“I was impressed by the calm of this crowd. No-one was shrieking, no-one was running. A young woman stopped me and said, “ I want to contact my father, can you help me?” That was my first interview.”
Robert Holloway was AFP’s UN Correspondent when the planes struck the Twin Towers, and smashed through his normal day’s work. He was talking at our Student Conference in Beirut – Reporting Conflict. Over 120 keen students had turned out on a Sunday Morning to join us at the Lebanese American University in Beirut.
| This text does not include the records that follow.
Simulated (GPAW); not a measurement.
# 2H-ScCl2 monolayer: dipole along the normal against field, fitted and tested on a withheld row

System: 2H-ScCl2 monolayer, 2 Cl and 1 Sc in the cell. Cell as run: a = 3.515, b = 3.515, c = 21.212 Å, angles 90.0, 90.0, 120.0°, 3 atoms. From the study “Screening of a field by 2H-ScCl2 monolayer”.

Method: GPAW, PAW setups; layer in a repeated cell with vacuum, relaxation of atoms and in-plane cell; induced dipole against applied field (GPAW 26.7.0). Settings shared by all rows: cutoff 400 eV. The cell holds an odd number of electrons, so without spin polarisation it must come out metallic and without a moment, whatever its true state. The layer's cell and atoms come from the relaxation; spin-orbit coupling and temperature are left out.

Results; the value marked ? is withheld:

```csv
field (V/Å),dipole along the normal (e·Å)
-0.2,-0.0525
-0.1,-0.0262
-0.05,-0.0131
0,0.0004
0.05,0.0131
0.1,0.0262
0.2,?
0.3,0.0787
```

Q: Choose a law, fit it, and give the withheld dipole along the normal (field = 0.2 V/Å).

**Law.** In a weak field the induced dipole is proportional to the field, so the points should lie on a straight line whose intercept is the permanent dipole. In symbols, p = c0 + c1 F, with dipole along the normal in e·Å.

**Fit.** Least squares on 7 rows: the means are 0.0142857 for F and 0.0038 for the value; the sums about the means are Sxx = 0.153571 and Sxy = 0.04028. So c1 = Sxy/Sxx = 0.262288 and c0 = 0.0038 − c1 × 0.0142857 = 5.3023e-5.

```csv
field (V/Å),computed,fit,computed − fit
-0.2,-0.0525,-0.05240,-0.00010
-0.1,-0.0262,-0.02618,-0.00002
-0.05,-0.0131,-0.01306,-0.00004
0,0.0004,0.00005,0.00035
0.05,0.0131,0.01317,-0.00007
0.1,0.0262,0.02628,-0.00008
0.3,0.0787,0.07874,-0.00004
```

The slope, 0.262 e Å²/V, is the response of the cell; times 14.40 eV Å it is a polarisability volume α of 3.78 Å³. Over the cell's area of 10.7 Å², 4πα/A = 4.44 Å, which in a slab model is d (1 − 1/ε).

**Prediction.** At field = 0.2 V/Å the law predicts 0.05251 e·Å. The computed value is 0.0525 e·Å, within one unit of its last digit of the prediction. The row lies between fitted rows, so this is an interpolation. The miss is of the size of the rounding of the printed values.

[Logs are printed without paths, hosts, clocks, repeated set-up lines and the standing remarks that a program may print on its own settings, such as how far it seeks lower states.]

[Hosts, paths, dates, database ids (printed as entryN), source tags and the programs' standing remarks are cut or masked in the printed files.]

Robert continued: “There was suddenly the most terrifying noise – if you can imagine a jet flying just above your head. And then there was total panic. A man fell to his knees, “Lord Jesus, Save Us. It is the end of the World”. It was the South Tower collapsing. “
“ I was working on pure adrenalin. The impact of what had happened didn’t hit me until later that day.“ It took Robert an hour and a half to walk to his office, and 30 failed phone calls for each one where he managed to file a report. Communications had stopped and transport had stopped. But the rumours hadn’t. There were stories of a policeman saving himself by surfing down the Towers; of one of the hijackers’ passports being found in the street; of dead bodies being ferried across the Hudson River.
“What fear can do is suspend your critical judgement , you become cynical, pessimistic and there is huge pressure on you to conform.” And then, in the following days, there is the aftermath says Robert, “The psychological impact of trauma – grief, anger, fear – becomes hard to bear.”
Would you willingly walk into a war zone?
“I go to tell the story , we take risks out of curiosity, out of a desire to tell the story. Curiosity is the first requirement of any journalist”.
Words from Sami Ketz, Bureau Chief for AFP in Beirut and a war reporter. He was talking about his experiences in Iraq.
“ War is the broken life of the conscript and the stoicism of his Mother ,” continued Sami, “It is also courage and humanity”. Then he told us about Mohammed Abbas Hassan. Mohammed was a 40 year old bus driver living in Baghdad. As the conflict got worse and worse and life for ordinary Iraqis got more and more terrifying, the bus drivers emerged as unlikely heroes. Mohammed, spent every night sleeping by his bus so that he could go to work in the morning. He didn’t see his wife, he didn’t see his children. His bus became a taxi, an ambulance and a hearse. “ People were so afraid, passengers asked me to drive them straight to their doors. I did it. It was the human conscience that made me do it.”
Stories apart, there was also plenty of advice on good journalistic practices and discussion of how to keep sane and accurate in the constant media storm we work in. But the subject that raised probably the most debate was that of “War Tourists”.
In Syria last year 87 journalists/artists/writers were killed according to Ayman Mhanna from the SKeyes Center. One of his concerns is the vulnerability of the “ War Tourist” – the freelance journalist, often young and hungry – who parachutes themselves into a conflict without the training, back up and insurance of a big media outlet. The phenomenon is “fuelled by the Western Media who buy their stories, “ says Ayman, and the journalists are being killed and kidnapped. But, Sami had a different perspective – for him it was all about the work, “I saw War Tourists (in Syria) and they are giving us stories that are wonderful!” . And“ In a conflict it is a way for young journalists to make a name, you have to give them a chance to, “ added Emilie Sueur of L’Orient Le Jour.
As the sessions ended and we all got ready to go and eat, fuel up on coffee and get to say all the things we hadn’t had time for. I asked the million dollar question – “ So how many of you want to be war correspondent?” About 15 students got to their feet – brave souls all!